Categories: Tech

TCL’s RayNeo X2 AR Glasses Live-Translate Conversations for Me

Trying on TCL’s RayNeo X2 AR glasses from a hotel suite in Las Vegas.
Scott Stein/CNET

A wave of VR and AR headsets and glasses are expected in 2023, arriving from companies including Apple, Sony, HTC and Meta. The number of future hardware players is growing, though — add TCL to that mix. 

You’ve probably heard of TCL as a TV manufacturer. TCL does a lot more than that, including phones. The Chinese electronics company has already dabbled in several generations of display-enabled glasses. Now, TCL is demonstrating two new prototype VR and AR headsets that show where things could go next: these devices were announced alongside a continually-evolving version of TCL’s already-available NXTWear display glasses I tried a few years ago.

Neither the VR headset nor AR glasses are actual coming-to-market products, but both show clear paths where TCL, a maker of displays, could gain footholds. TCL is already a partner with Qualcomm on AR and VR devices, and both the VR and AR glasses I tried use the several-years-old Snapdragon XR2 that’s in the Meta Quest 2

TCL announced its move into AR glasses last January, but the new AR hardware, plus a surprise VR headset, is now actually available to demo in Las Vegas. I gave all three devices a test drive in a hotel suite ahead of this year’s CES.

From a certain angle, these glasses look almost normal. Note the waveguides in the lenses, though, which help project the displays.


Scott Stein/CNET

The RayNeo X2 AR glasses, using built-in waveguides into the lenses that project Micro LED displays that hover in front of both eyes, look borderline normal from certain angles. The still-bulky glasses don’t use Qualcomm’s recently announced AR glasses-optimized AR1 chipset yet, but you could imagine they will. Representatives from TCL in Las Vegas confirmed that’s eventually the plan, which will likely make these glasses even smaller.

The glasses have prescription inserts that are meant to be used instead of wearing your own glasses underneath. TCL has a wide range of inserts for this pair of glasses, including ones that could come close to my -8.2 myopic vision.

I tried a few simple demos with the glasses, which have their own touchpad control on one arm to navigate and tap through apps, but also support hand tracking (which I didn’t get to try). The most impressive is a real-time translation tool that allowed me to understand someone in the room speaking in Chinese to me. However, the live transcription also presents what everyone in earshot is saying, too, including myself. It’s reminiscent of what Google is already working on for its own assistive AR glasses project.

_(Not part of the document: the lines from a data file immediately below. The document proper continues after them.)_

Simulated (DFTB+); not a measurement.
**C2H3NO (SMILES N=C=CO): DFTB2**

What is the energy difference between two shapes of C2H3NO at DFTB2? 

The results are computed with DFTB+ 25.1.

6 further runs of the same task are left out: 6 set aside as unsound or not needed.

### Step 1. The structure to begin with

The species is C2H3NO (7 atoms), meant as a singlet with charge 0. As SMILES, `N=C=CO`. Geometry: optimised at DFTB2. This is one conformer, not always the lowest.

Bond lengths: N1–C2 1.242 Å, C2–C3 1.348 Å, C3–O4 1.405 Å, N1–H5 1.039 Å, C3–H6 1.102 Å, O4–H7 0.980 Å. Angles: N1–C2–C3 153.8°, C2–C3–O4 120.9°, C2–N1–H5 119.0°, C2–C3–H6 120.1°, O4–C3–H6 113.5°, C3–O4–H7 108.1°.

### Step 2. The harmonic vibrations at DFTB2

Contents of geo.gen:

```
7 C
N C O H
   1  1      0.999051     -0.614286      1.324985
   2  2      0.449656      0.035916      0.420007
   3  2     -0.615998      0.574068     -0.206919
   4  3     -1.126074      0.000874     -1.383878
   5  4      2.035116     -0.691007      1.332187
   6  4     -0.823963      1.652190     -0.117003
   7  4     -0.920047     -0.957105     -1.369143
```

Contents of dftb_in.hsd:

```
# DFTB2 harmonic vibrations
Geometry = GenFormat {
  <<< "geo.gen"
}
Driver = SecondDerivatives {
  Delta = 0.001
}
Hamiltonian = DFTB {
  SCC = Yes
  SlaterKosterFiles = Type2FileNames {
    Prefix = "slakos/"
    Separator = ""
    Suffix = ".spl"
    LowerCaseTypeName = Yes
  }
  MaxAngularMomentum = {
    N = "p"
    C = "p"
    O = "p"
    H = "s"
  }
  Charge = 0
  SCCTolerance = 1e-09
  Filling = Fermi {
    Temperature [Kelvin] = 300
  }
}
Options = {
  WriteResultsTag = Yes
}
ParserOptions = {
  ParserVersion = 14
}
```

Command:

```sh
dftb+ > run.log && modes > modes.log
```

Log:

Another demo, showing navigation, shows pop-up directions much like what glasses including Google Glass have done. The glasses can also play music through their arms as levels low enough to not be heard by others, reminiscent of Meta’s Ray-Ban Stories glasses. 

TCL’s VR headset looks unremarkable cosmetically, but does have its own prescription-adjusting dials inside: it’s meant to be worn without glasses.


Scott Stein/CNET

The TCL NXTWear V VR headset, TCL’s concept entry towards making a Quest competitor much like the Pico 4, feels like it still had unpolished tracking and controller movement, but the lightweight design is reminiscent of where headsets are going, and it has color passthrough cameras that could eventually work with mixed reality. It’s definitely more compact than the Quest 2, and has what seems like a vivid display… except, I can’t quite tell with my eye prescription. Much like the compact HTC Vive Flow VR goggles, this headset is also meant be worn without glasses, and has its own vision-adjusting diopter instead of prescription inserts, but the settings max out at a -7. My nearsightedness is worse. It’s a problem future VR and AR headsets still need to solve.

TCL’s NXTWear S glasses are really just hardware that projects a fixed but very vivid display mirrored from a phone, PC, or game system.


Scott Stein/CNET

TCL also has another more advanced set of NXTWear S display glasses, a portable wearable display that’s an improvement on a pair I tried a few years ago. The new model uses a better Micro-AMOLED display showing off a surprisingly vivid hovering screen of whatever they’re plugged into, with a display resolution that TCL compares to 49 pixels per degree (translation: It’s a limited viewing area, but looks like a full version of your phone display at a retina-resolution-type level of crispness). I connected with a TCL phone over USB-C, trying a new feature that turns the phone into a motion-controlled pointer that casts a line to the floating screen to select buttons and open apps.

Nobody has been able to make true everyday mass-adoption AR glasses work at a large scale yet, although many companies are trying and several already have products available. Qualcomm has already promised that a wave of new AR glasses are coming between 2023 and 2025, and TCL looks to have already shown a hint of what it’s aiming for. If the company’s VR/AR trajectory looks anything like its success path with TVs, it could be a major player for headset displays over time.